A recent Workplace Relations Commission decision emphasises the importance of employers’ statutory obligations to employees with disabilities. We examine the facts of the case and outline the impact for employers.
The Claimant worked with the Respondent Company (the “Company”) since 2005 as a manufacturing worker. The Company operated on a 24/7 basis, where the Claimant worked a shift cycle. This cycle consisted of a five-week period, which alternated between working days, on-call and night shifts before the cycle would start again.
The Claimant worked for the Respondent on the shift cycle for nine years before taking ill with depression. As a result, she was absent from work on sick leave for 10 months. The Claimant gave evidence of her feeling as though she was “constantly jetlagged” which was caused by the shift cycle.
The Claimant attended the Company’s occupational health physician on a number of occasions and a recommendation was made for the Claimant to return to work provided that she could be accommodated by working day shifts.
The Company subsequently discussed this with the Claimant and informed her that, in line with a collective agreement and a Labour Court recommendation, should any vacant day shifts become available, she would have to compete in the same manner for them as her co-workers. The Claimant’s disability would not be taken into consideration.

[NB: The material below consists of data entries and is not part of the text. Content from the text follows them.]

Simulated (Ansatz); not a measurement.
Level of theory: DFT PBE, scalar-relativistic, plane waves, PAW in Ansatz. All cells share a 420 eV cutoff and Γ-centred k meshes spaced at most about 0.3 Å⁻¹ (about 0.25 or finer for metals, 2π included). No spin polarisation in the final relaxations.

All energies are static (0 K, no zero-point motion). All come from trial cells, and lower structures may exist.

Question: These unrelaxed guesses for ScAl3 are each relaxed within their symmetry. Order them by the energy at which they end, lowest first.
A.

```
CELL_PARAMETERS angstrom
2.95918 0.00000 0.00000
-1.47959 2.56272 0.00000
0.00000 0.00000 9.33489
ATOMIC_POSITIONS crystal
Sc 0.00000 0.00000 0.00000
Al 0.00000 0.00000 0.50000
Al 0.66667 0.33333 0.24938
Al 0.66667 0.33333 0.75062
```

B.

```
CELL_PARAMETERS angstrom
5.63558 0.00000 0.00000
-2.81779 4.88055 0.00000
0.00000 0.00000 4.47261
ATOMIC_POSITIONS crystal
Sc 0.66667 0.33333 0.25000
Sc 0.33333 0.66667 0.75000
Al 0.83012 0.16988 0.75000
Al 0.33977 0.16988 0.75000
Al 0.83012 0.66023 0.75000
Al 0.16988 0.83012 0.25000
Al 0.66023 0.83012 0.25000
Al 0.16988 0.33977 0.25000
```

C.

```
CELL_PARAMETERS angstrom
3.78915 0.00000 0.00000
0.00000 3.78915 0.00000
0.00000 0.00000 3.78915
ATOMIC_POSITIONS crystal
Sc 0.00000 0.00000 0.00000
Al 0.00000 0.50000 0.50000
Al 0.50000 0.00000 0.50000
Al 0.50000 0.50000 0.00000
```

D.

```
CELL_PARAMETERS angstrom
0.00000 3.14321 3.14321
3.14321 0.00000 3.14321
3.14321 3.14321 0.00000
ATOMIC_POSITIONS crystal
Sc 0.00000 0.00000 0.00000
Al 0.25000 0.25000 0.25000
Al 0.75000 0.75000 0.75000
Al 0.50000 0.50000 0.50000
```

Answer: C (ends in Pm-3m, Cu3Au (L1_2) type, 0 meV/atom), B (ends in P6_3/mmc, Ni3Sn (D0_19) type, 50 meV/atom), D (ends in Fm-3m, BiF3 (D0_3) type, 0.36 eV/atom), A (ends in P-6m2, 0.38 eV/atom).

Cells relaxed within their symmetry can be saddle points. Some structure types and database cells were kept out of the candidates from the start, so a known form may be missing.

The WRC considered the relevant provisions of the Employment Equality Acts 1998 – 2015 and, in particular, the degree of reasonable accommodation which must be afforded to an employee with a disability. The WRC expressed the view that reasonable accommodation includes for example, adaptation of patterns of working time and distribution of tasks or the provision of training.
The Company contended that a Labour Court recommendation coupled with a collective agreement took precedence over the Claimant’s statutory rights.
The Company also asserted that even though the parent company of the Company was a billion dollar company, the Irish entity did not have the financial means to accommodate the Claimant. However, the Company did not provide any evidence of the financial situation of the Irish entity.
The WRC concluded that the collective agreement and the Labour Court recommendation, on which the Company sought to rely, could not be afforded more weight over the Claimant’s statutory rights. The WRC held that an employer cannot pick and choose whether or not they should implement adaptations for a disabled employee, unless it would come at a disproportionate cost to the employer.
The Company did not satisfy the WRC that there was a disproportionate cost to accommodate the Claimant. The WRC held that the Claimant had been discriminated against on the grounds of disability and awarded her compensation of €20,000.
This is a reminder for all employers to revise their internal policies regarding disability and employees. Employers will not be able to rely upon a collective agreement or a Labour Court recommendation in order to sidestep their statutory obligations to their employees. The WRC has reminded all employers that it is not enough to simply have the employee independently assessed. In order to discharge their duty, an employer must take into consideration any practical recommendations made as a result of an occupational health assessment. The requirement to reasonably accommodate an employee with a disability can only be avoided if it would impose a disproportionate financial burden on the employer.